[Python-Dev] Signal-resistant code (was: Two random and nearly unrelated ideas)
Guido van Rossum
guido@python.org
Wed, 04 Sep 2002 15:16:25 -0400
> > what is EINTER-safe?
>
> When an I/O operation is interrupted by an unmasked signal it returns
> with errno==EINTR. The state of the file is not affected and repeating
> the operation should recover and continue with no loss of data.
What if the operation is a select() call? Is restarting the right
thing? How to take into account the consumed portion of the timeout,
if given?
> Here is an EINTR-safe version of read:
>
> ssize_t safe_read(int fd, void *buf, size_t count) {
> ssize_t result;
> do {
> result = read(fd, buf, count);
> } while (result == -1 && errno == EINTR);
> return result;
> }
>
> When exposing the C I/O calls to Python you can either:
>
> 1. Use EINTR-safe I/O and hide this from the user.
> 2. Pass on EINTR to the user.
>
> Python currently does #2 with a big caveat - the internal buffering
> of functions like file.read or file.readline is messed up and cannot be
> cleanly restarted. This makes signals unusable for delivery of asynchronous
> events in the background without affecting the state of the main program.
Can you point to a place in the code where this is happening?
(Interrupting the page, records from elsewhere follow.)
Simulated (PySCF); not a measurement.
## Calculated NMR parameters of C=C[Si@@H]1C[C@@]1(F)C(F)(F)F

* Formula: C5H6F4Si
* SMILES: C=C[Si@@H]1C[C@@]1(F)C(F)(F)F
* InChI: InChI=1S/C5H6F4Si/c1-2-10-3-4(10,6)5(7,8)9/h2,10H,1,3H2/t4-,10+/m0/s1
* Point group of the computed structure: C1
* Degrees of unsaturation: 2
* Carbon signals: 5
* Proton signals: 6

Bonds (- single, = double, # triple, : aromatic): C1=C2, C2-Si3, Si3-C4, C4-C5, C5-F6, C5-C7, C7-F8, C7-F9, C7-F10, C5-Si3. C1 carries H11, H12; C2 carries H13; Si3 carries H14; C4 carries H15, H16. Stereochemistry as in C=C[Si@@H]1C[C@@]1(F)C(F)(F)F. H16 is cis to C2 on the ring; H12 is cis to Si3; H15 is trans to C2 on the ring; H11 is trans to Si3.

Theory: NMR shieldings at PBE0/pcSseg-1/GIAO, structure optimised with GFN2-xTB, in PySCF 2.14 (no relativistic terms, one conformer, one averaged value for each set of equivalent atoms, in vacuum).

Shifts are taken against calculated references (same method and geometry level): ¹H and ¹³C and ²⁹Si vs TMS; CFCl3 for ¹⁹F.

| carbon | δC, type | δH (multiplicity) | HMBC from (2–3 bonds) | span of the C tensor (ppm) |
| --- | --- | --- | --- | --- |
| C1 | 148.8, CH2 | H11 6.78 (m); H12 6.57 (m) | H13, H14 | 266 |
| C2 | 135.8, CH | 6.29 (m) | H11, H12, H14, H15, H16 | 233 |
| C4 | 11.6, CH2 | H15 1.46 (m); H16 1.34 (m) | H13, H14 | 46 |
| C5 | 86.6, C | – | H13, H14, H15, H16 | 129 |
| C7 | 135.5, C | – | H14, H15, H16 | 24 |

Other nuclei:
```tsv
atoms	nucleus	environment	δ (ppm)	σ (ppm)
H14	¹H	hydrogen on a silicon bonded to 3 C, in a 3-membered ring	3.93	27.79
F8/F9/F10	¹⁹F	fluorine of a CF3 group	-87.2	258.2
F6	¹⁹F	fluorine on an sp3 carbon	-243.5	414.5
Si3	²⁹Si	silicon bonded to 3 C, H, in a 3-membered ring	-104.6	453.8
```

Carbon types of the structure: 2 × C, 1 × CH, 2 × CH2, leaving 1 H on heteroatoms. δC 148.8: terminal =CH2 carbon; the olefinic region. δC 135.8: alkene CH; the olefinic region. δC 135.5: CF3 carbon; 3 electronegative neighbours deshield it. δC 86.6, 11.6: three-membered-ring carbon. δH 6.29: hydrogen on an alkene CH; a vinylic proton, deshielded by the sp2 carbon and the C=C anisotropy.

Or is this a stdio problem? I believe that calls like fgets() and
getchar() don't lose data, but maybe I misunderstand your observation.
As I said before, I'm very skeptical that making the I/O ops
EINTR-safe would be enough to allow the use of signals as siggested by
Skip, but that might still be useful for other purposes, *if* we can
decide when to honor EINTR and when not.